In most IT programs, achieving such alignment is not a one-time event occurring at the beginning of a program but an ongoing process critical throughout the strategy, planning, design, development and fielding of systems delivered by the program. This is an entire life-cycle process. Significant change is inevitable in an IT program as it evolves, and ongoing alignment is critical to success. Having key stakeholders involved in essential program decisions is a critical element in ensuring such alignment.

How best to ensure good program governance? Based on my experience, an agency should establish a separate program-level governance board for any key IT transformation program. A program governance board is empowered to make decisions related to that program. Members of a program governance board are typically executives and represent the key stakeholder organizations of that program. Those members must have the authority to commit their organizations to activities related to the program. The program manager should have a single reporting chain, and it should be to that program’s governance board.

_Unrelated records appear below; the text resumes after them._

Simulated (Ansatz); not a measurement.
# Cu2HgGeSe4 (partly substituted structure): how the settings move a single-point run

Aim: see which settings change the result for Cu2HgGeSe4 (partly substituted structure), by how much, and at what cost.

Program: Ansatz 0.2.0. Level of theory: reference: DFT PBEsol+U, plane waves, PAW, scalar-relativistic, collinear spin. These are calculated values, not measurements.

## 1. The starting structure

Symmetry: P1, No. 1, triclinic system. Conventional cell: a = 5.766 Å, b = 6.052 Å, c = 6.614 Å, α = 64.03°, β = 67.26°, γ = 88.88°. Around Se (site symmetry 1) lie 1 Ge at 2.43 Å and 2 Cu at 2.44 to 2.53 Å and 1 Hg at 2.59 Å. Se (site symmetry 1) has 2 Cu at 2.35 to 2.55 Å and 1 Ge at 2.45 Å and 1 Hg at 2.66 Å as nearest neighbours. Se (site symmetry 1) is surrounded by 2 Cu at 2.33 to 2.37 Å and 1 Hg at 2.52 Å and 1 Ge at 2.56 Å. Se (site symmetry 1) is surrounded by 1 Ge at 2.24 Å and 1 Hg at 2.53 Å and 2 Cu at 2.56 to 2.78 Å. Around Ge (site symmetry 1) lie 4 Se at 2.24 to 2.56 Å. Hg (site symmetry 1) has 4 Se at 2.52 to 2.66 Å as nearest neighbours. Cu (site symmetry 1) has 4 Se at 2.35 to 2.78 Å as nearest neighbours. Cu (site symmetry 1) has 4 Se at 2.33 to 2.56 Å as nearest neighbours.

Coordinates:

For a program governance board to be effective, it is imperative to create an environment of collaboration and trust among the board members. To promote such collaboration, decisions in a governance board should be consensus-driven, not reduced to a vote-counting exercise. If a governance board cannot make a critical decision through consensus, the decision is escalated to the next highest-level board (likely an investment review board in most agencies) or, if need be, the head of the agency. But if a governance board is empowered to make decisions, the members will strive to reach consensus and drive significantly improved alignment amongst themselves in the vast majority of cases. In an organization with mature governance, boards will force themselves to make tough decisions. This is what an agency’s leadership should want—the key executives most affected by a decision working collaboratively to weigh all issues and make the optimal decision for the program and hence, the agency.

One last point on program governance—while an investment review board or other enterprise governance board will typically meet bi-monthly or quarterly, program-governance boards are generally more active. In today’s environment of moving to incremental or even agile development, an IT program-governance board should be meeting no less than monthly and, in some cases, even every other week, depending on the type of program and life cycle stage of the investment. This is the level of commitment required of executives of the key stakeholder organizations to help ensure program success.